Dean Moody-Adams controversially resigned last semester, leaving a vacancy that former chemistry department chair James Valentini temporarily filled. Until a couple weeks ago, there was absolutely no news about who the permanent replacement would be. Finally, a search committee that would include two students was announced—with mere weeks left in the semester.
We echo the sentiments in a recent op-ed from four outgoing student leaders ("Add elected student representatives to search for dean," April 4). The op-ed called for students in elected positions to serve on the committee, as they alone can claim to represent the students of Columbia College. While we were happy to see students on the committee, we were far from satisfied with the specific appointments because of their connection to the administration. Both are members of the Undergraduate Recruitment Committee, an organization that glorifies Columbia and sells it to prospective students. Furthermore, student members of the URC are appointed by and are under the oversight of the administration, giving us more reason to be skeptical.
To its credit, the administration—and specifically Dean of Student Affairs Kevin Shollenberger—listened and responded, and announced last week that CCSC president-elect Karishma Habbu would also serve on the committee. We are glad that the administration is proving that it actually listens to students, but there is a great deal of work still to be done to ensure an optimal selection process. First, we expect Habbu, in her first real role as CCSC president, to respect student interests and truly speak on behalf of Columbia College students. High standards should be set for her. She should outline her plans for gathering student feedback and conveying it to the committee. She should also report the committee's progress at CCSC meetings to the student body. Given that CCSC presented her with a list of recommendations of what it would like to see in a new dean, it is now Habbu's responsibility to respect them.

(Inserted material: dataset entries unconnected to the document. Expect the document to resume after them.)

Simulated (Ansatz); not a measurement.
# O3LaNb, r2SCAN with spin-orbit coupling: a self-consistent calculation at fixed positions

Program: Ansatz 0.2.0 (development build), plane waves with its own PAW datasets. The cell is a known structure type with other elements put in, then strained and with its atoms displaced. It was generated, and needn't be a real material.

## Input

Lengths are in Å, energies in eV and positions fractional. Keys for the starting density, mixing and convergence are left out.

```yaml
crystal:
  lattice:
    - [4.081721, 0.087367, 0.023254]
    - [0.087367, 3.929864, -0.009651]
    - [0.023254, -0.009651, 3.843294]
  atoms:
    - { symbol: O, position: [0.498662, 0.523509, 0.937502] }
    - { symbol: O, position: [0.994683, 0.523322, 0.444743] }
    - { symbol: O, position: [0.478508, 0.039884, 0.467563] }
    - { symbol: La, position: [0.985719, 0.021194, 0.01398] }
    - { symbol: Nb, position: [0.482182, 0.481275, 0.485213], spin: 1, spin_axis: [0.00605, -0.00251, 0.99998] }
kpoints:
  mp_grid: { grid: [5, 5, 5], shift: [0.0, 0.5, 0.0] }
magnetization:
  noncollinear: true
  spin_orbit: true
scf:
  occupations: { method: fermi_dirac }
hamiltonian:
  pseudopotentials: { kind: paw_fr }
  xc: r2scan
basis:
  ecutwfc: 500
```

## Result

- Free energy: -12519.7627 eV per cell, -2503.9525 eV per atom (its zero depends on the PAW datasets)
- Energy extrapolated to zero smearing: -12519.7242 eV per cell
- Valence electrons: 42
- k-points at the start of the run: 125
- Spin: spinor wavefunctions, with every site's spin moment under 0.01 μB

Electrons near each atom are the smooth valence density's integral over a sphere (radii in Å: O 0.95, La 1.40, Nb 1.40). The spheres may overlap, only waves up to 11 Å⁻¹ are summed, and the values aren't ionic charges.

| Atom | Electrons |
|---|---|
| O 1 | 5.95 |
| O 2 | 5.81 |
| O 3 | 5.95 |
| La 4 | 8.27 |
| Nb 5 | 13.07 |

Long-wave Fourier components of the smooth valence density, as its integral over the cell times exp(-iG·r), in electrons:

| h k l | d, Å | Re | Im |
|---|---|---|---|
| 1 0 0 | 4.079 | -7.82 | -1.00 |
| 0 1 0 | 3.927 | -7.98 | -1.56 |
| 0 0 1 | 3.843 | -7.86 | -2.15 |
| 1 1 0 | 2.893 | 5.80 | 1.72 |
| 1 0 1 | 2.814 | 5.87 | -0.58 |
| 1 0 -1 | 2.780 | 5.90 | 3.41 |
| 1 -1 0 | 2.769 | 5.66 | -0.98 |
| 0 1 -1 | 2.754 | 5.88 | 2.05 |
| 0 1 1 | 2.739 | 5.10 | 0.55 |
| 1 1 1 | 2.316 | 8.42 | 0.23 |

Second, more elected student leaders should serve on the committee, as such responsibilities should have been assigned to them to begin with. As of now, the only people voicing concerns are outgoing student leaders—where are the incoming ones? We feel that a newly elected student leader cannot stand up to the task of representing the entire student body alone, and we hope to see more appointments. The most logical are the three University Senators for Columbia College.
Furthermore, we hope to see more transparency in the process. We do not expect the committee to be open to the public or the press, but we hope to be notified of the criteria that are being used to evaluate a new dean. Even if more students are not appointed to the committee, which may be likely as the semester is ending soon, students can still have an impact. We strongly urge our readers to send nominations for the next dean to firstname.lastname@example.org by April 15. Dean Moody-Adams' resignation was marked with a lack of transparency and student participation. We hope that will change as the University—and Columbia College students—find her replacement.
Andrea Garcia-Vargas recused herself from the writing of this editorial because of personal connections to the two students added to the dean search committee.